It is precisely this attitude of waiting for everything
to fall in place before taking the next step that has left
India so far behind in the IT revolution. Why, for example,
have we not thought of utilishing the Internet for education?
Instead of whining about non-existent classrooms and the poor
quality of teachers, the government could have set up small
cyber classrooms in remote villages using a dedicated power
line. A pilot experiment in Delhi in which an Internet terminal
was set up in a slum showed that illiterate children were
able to handle it in no time and began surfing for sites that
they found particularly interesting. For the first time ever,
the marginalished villagers has a chance to access knowledge,
something which has been denied to him for millennia. At last,
he faces the real possibility of extricating himself from
the clutches of the middleman and petty officials who have
exploited him and kept him in bondage. With information technology,
geographical inaccessibility and social disparities will lose
some of their salience. This is not to say that rural India
will suddenly be liberated. For 50 years we have been talking
of bridging the rural-urban divide. The chasm has only widened.

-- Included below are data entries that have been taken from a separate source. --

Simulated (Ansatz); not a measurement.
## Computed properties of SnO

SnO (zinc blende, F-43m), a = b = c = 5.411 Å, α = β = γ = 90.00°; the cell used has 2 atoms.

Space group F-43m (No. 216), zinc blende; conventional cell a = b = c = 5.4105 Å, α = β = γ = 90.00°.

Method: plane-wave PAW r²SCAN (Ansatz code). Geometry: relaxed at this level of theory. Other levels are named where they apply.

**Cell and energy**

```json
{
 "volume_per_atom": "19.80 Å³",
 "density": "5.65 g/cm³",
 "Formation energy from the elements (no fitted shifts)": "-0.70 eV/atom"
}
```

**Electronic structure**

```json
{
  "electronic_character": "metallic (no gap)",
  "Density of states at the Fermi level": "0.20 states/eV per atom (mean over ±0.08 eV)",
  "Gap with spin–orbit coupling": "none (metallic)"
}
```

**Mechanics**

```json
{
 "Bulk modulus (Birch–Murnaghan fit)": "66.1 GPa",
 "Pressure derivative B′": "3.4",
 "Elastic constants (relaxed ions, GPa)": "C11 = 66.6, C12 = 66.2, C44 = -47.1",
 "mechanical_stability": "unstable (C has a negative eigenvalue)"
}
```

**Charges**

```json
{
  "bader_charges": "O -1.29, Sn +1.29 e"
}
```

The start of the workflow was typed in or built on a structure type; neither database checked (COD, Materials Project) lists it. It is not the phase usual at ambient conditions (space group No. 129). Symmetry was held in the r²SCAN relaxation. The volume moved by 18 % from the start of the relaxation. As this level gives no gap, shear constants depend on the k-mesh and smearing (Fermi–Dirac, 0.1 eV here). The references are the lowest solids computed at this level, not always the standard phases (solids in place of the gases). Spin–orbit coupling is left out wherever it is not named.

However, the case with which the people of Dhar have taken
to using information technology shows the paradigm shift which
can be effected with minimum investment. The whole district
has been wired for as little as Rs.25 lakh. This model should
ideally be replicated in as many rural areas as possible.
the only people complaining will be superfatted bureaucrats
and lethargic politicians rendered increasingly irrelevant
by the spreading web of information.